Nothing Sacred

By Douglas Rushkoff. Published in Contemplate: The International Journal of Cultural Jewish Thought on 1 January 2007

Can we talk? Why aren’t I surprised that none other than Joan Rivers is responsible for one of the most accurate condensations of the core values of a three thousand year old tradition. It was the Jews’ struggle for self-preservation, after all, as well as their deeply held humanist beliefs, that made them promoters of open discussion–so much that third century Romans purchased memberships in Jewish synagogues just so they could take part in intellectual conversations.

Sadly, for many Jews today, Judaism is a closed book. Jewish texts are not open for scrutiny; they are intentionally left closed. In many synagogues, community is either forgone or leveraged in the name of fundraising for a besieged Israel. The iconoclasm intrinsic to the descendants of Abraham–the legendary idol smasher–has been discarded, but the obsolete racist and sexist beliefs of our ancestors–some prayer books still include a prayer that thanks God for not making us women1–have been preserved.

1 Part of the Birkot Hashachar, or morning blessings, stiII often recited in Orthodox prayer. [Ed.]

The good news is that Judaism has faced such crises before and survived. In each instance, a small minority of the Jewish population adopted a radically recontextualized understanding of its fundamental tenets. And in each instance, only that small minority flourished, carrying into the next era what would from then on be called “Judaism.” Each successful shift involved experiencing, or reexperiencing, Judaism’s most essential insights of basic humanism and iconoclasm.

Unfortunately, the current landscape of Jewish offerings isn’t pretty. Take the new age movement, which offers a wide variety of spiritual choices for those fed up with the institutional biases of religion. Kabbalah feels cool and controversial: not your father’s Judaism. But its “secret” truths have nothing to do with the origins of Torah or the development of Jewish law. Devotees pay thousands of dollars for multivolume sets of the Zohar, an ancient mystical interpretation of Judaism that is written in ancient Aramaic. They don’t read these books, but instead, pass their eyes over the cryptic text and absorb the energy within them. Seeking something spiritual while still getting to be Jewish, most get neither.

The reinvention of Judaism as “cool” is also the aim of philanthropies and outreach organizations that have taken it upon themselves to repackage a religion for a vast population of lapsed and disaffected Jews. Outreach organizations define Jews as people who are affiliated with a Jewish organization. Their efforts fail to take into account the sociological research indicating that most Americans define their social, political, or religious affiliations not through centralized institutions, but through a more complex and self-defined set of “loose connections”. Instead of working to strengthen these connections most outreach groups think of Jews as being “in” or “out” based on their willingness to pay temple dues. People who don’t belong to a synagogue are considered “lapsed” and in need of active recruitment. Through focus groups and consumer research, these organizations seek to identify their target market’s barriers to participating in organized Judaism and then appeal to these sensibilities. It all comes down to making Judaism look more hip to a modern audience, even if this means resorting to the tactics of a soft drink advertiser.

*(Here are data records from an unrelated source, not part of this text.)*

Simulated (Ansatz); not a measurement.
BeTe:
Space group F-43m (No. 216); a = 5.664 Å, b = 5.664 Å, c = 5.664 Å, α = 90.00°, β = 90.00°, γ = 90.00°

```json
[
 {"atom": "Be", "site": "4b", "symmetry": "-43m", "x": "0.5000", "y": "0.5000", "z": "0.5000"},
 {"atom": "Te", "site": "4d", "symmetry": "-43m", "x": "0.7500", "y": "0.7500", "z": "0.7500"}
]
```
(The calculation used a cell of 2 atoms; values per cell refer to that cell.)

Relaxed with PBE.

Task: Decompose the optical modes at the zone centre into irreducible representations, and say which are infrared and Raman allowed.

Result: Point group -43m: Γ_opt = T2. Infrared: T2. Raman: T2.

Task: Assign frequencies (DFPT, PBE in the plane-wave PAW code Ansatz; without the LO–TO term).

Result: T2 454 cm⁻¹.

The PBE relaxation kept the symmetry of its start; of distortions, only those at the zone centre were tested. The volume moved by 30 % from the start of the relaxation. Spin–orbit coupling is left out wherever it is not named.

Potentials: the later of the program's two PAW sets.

The challenge to Jews, and to all thinking people, is to resist the temptation to fall into yet another polarized, nationalist, or God forbid, holy posture. Instead we must resolve ourselves to reaching back to Judaism’s core beliefs. The prophets stressed social ideals and compassion; the Jewish holidays are meant to instill a sense of compassion on behalf of Jews and strangers alike. And what is the parting of the Red Sea in the Exodus fable if not a singular act of social justice–the liberation of an oppressed people? While Judaism holds no exclusive claim to these values, its ability to turn them into life practices makes it an indispensable resource for a civilization experiencing such a series of disorienting shifts. It is high time these core values were exhumed and revived.

Just as the definition of social justice had to evolve over time, so must the definition of what it means to be Jewish. Fortunately, Judaism is open to discussion. It can be questioned and reinterpreted; indeed, it is supposed to be reinterpreted, for the paramount Jewish tradition is to question and break with tradition itself. Is it so very presumptuous that we might spearhead a discussion that launches a new set of inquiries into and expressions of what it means to be Jewish today? It is the way we’ve launched renaissances, after all.

Though it is with great reluctance that we assume this mantle, we–the literate, intelligent, and somewhat lapsed Jews of today–are as likely candidates as any to revive Judaism, on our own terms, together.